Union Pacific Corp. (NYSE:UNP) is demonstrating a clear acceleration in its operational and financial performance, fueled by significant productivity gains and a strong earnings beat in its latest quarter.
This resurgence, coupled with strategic advancements and a dividend increase, signals a strong trajectory for the rail giant amid evolving market dynamics.
Bank of America Securities (BofA) analyst Ken Hoexter reiterated a Buy rating on Union Pacific Corp. and raised the price forecast to $271 from $262, citing growing confidence in the company’s operational and financial trajectory under CEO Jim Vena.
Also Read: Is Warren Buffett’s $347 Billion Cash Buying Railroads? Here’s What The Oracle Of Omaha Said
Hoexter now applies a 20.5x multiple to 2026 EPS, above Union Pacific’s historical 14x–20x range, to reflect meaningful improvements in service, cost discipline, and the cultural transformation already underway.
He expects a strong earnings recovery in 2025, with EPS projected to rise from $11.06 in 2024 to $11.80 in 2025 and $13.20 in 2026. This outlook aligns with management’s long-term target of high-single to low-double-digit compound annual growth.
The second-quarter earnings beat, $3.03 adjusted EPS versus $2.92 consensus, and an industry-best adjusted operating ratio of 58.1% further strengthen his conviction in the turnaround story.

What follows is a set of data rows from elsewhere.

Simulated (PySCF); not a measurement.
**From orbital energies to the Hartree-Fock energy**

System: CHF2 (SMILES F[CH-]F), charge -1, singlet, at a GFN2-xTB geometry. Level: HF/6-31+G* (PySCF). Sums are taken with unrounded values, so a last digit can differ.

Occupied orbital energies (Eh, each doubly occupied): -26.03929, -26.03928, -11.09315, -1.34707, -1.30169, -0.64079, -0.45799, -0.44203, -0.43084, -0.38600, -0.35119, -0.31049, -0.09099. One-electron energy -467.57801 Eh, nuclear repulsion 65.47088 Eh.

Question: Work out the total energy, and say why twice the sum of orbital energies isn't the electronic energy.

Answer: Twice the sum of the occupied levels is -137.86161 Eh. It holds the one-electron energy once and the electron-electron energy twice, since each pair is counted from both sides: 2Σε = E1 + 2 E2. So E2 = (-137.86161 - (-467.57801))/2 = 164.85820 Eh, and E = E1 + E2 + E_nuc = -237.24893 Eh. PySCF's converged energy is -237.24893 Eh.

While acknowledging potential dilution risks from merger talks with Norfolk Southern (NYSE:NSC), Hoexter sees the proposed combination as strategically aligned with the Trump administration’s push to modernize U.S. infrastructure and create a more competitive transcontinental rail network.
He also expects Union Pacific to maintain healthy leverage between 2.7x and 3.0x, continue scaling its share repurchase program, and reaccelerate top-line growth.
Union Pacific outperformed in the second quarter, posting $6.15 billion in revenue, up 2% year over year, driven by 4% volume growth, strong core pricing, and record productivity.
Adjusted operating income rose 5% to $2.53 billion, while key efficiency metrics showed notable gains: freight car velocity improved 10%, locomotive productivity increased 5%, and workforce productivity jumped 9%.
The board approved a 3% increase in the quarterly dividend to $1.38 per share, payable Sept. 30. Management reaffirmed its full-year guidance, with earnings tracking toward the high end of its long-term growth outlook.
Beyond BofA, other analysts have also adjusted their positions on Union Pacific. Wells Fargo analyst Christian Wetherbee maintained an Overweight rating and raised his price target from $250 to $260. Conversely, Evercore ISI’s Jonathan Chappell maintained an In-Line rating but slightly trimmed his price target from $244 to $238. Notably, Jefferies analyst Stephanie Moore upgraded the stock from Hold to Buy, significantly lifting her price target from $250 to $285.
Price Action: UNP shares are trading higher by 2.27% at $224.64 at the last check on Friday.